ASUS ROG Thor 850W & 1200W PSU Review
Published: 16th December 2018 | Source: ASUS ROG | Price: |
Inside the Box - What does an ROG PSU look like?
When it comes to ROG packaging, ASUS always tries to one-up their competition, offering a similar unboxing experience regardless of whether you are opting the box of an AIO liquid cooler, a motherboard or other high-end components. This same attention to detail applies to their Thor power supplies, making them feel distinctly ROG.
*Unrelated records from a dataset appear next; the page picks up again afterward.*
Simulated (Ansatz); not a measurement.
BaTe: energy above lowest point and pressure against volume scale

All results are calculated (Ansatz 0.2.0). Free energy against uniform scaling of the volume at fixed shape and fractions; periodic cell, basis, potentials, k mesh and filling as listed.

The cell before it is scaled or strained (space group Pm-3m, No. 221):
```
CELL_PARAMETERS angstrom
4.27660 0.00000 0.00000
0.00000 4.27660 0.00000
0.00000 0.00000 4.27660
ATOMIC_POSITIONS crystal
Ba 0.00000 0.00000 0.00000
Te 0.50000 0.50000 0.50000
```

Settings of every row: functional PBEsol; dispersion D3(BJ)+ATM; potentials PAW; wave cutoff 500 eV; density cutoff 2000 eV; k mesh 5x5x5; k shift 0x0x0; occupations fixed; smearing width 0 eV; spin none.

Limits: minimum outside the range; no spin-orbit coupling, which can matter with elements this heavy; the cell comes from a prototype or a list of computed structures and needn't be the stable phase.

As far as packaging goes there is little to complain about here, everything is contained in its own compartment, and the box itself can handle getting dropped without harming the precious components inside. You will need to find an especially careless courier to damage this unit in transit, which is an excellent thing in the world of online retail.
Now that we have made our way inside, we can finally see what power supplies look like within the Republic of Gamers, presenting us with an angular look with a diagonally stripped fan grill which features a painted ROG eye logo on top as well as ROG lettering.
We can also see a lot of exposed screw points, adding a rugged feel to the unit, while also making the power supply appear easy to disassemble, not that we recommend dismantling your PSU.
When looking at both the 850W (top) and 1200W (bottom) ROG Thor units, we can see that both feature similar designs, with the 1200W being 30mm longer, making it 190mm in length. This extra space allows the larger unit to feature a larger RGB illuminated eye logo as well as the volume needed to contain 1200W-grade componentry.
Both units also feature a button on the rear of the unit that allows users to enable or disable the power supply's 0dB fan mode, granting users no fan noise under low loads or the peace of mind that their PSU fan is always gently spinning and dissipating heat.
Both the 850W and 1200W ROG Thor PSUs offer an OLED display on the side of the unit, which allows them to show users how much power is being drawn at any given time.
This design feature will force users of this power supply to mount this PSU in a "fan-facing-up" orientation in most PC cases, as otherwise the text on the unit would be upside down. Cases with a PSU shroud are not ideal for this power supply, as they will typically force users to cover the Thor's ARGB LEDs and its OLED screen, blocking the unit's major selling points.
The ARGB LEDs on this power supply can be controlled using ASUS Aura Sync on any motherboard with an ARGB LED header. I wonder how these powered elements will impact the PSU's efficiency ratings.
As expected the 1200W Thor PSU features more power outputs than it's little brother, with both PSUs featuring a single 24-pin connection, two 8/4-pin CPU/EPS power connectors, twelve SATA connections, five Molex connections and a single floppy connector.
The only difference between each unit is in its PCIe connections, with the 850W model featuring four 8/6-pin PCIe power connectors while the 1200W model offers up to eight PCIe 8/6-pin connectors.
Looking at the cables below, we can see that the most important cables are all individually sleeves, including the 24-pin, the 8-pin EPS cables and four of the 8/6-pin PCIe connections with the 1200W unit. The other 8/6-pins (which are unlikely to be used by most builders) are sleeved together with a plastic braid.
The Molex, Floppy and SATA power cables are all using black plastic cables, all of which are unlikely to be seen from a case window. No major PSU makers ship these cables with individual sleeving, so we don't expect ASUS to do so.
Bundles with all of ASUS' ROG Thor power supplies is a 20% off Cablemod voucher as well as a set of ROG Cablemod cable combs, allowing ROG Thor users to purchase more sleeved cables at a discounter price and to better manage their sleeved cabled wothout the need to purchase cable combs. Nice touch ROG.
Also bundled with the unit is a collection of ROG velcro ties and standard cable ties, both of which will be useful when cleaning up the cabled runs inside your system. The unit also comes with four screws which will allow you to mount the PSU to your case, a standard add-on for most, if not all, ATX power supplies.
Like all power supplies, ASUS needs to stick a certifications sticker onto their unit, with the label being seated at the bottom of the unit, the opposite side of the ROG Thor's 135mm fan. This sticker will be hidden from view in most cases, as ASrecommendscomends placing this PSU in a fan-facing-up configuration, albeit just for aesthetic reasons.